Shader Part 1


If you have just recently got interested in shader programming then it can be hard to get to grips with to start with.  This tutorial will take you through the basic steps to get a surface and a fragment shader working.  It will also introduce you to some of the functions and variables in Unity’s shader includes which can differ from the documentation you find online.

You should read this article if:

  • You are new to shader programming in general
  • You want to build shaders to do cool things in your game but you can’t find one that fits your needs
  • Strumpy Shader Editor isn’t helping because you don’t get the basic principles
  • You want to manipulate textures inside your shader

This is the first of several articles that will build up to much more complex shaders.  This first article is very simple indeed.

About The Author

I’m new to shader programming too – so I decided to write this guide to help people get to grips with the starting point of shaders that I had so much trouble over.  I am decidedly not an expert shader programmer.

I read and re-read the documentation trying to work out what I wanted to know and it just wasn’t in the right order for me.  So I thought I’d build this tutorial and share the knowledge I used.  Now when I read the documentation it makes a lot more sense!

While all of the examples in this tutorial work, there maybe better ways of doing some of these things.  If you know one – please add a comment!

My reason for getting into shader programming was to build something that I needed for a world populated with an endless array of different characters.  I needed to build a combined mesh out of multiple parts so I only have one draw call per character.
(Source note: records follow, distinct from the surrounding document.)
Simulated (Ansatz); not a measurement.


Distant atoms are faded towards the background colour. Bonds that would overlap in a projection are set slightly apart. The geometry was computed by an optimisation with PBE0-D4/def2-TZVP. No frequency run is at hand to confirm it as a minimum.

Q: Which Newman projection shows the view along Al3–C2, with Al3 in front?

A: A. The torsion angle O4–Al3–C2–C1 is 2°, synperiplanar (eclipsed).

Having enabled and disabled different items of clothing I modify the base meshes with Megafiers – then I need to have only 1 texture for all of the new models but I need to be able to colour skin, clothing and everything else differently for each character.

I came up with a plan that uses 3 tiny 4×4 textures that are unique for every character and a shader to do the work of using these to colour the model.  I’m planning to fully explain this shader in this tutorial series.

Shaders & Materials

Ok so a shader‘s job is to take your mesh and render it on the screen.  A shader can define a number of properties that you will use to affect what is displayed when your model is rendered – the settings of those properties when stored are a material.

Shaders come in a number of flavours:

  • Surface shaders – these remove most of the hard work and are great for many circumstances
  • Fragment shaders – make you do much more work, are harder to write, but also allow you to do low level things like Vertex lighting which is useful on mobile devices and multiple passes which are necessary for more advanced effects.
In this article we will concentrate on Surface shaders

Resources for Writing Shaders

So the three most important resources you can use for information on writing shaders are:

The Shader Pipeline

You are going to find a lot of stuff about the pipeline of shaders – I’m going to dumb this down to my level.

The job of a shader is to take some 3D geometry and turn it into pixels on a 2D screen.  The good news is that you only get involved in a couple of bits of that process.  For a surface shader it looks like this:


Note that you are really not setting the final color of the pixel which will be lit after your function exits, this means you can pass out a normal to affect the lighting

A fragment shader has a similar path but actually has to have the Vertex Function and needs to do a lot of work in it to work out information for the pixel part.  Surface shaders hide that.

So that’s how your code is called, let’s look at what your code needs to look like:


You are going to write a shader and it’s probably going to have some properties and it will have one or more subshaders.  The subshader used will depend on the platform that you are running on. You should also specify a Fallback shader that will be used if none of your subshaders can be run on the target device.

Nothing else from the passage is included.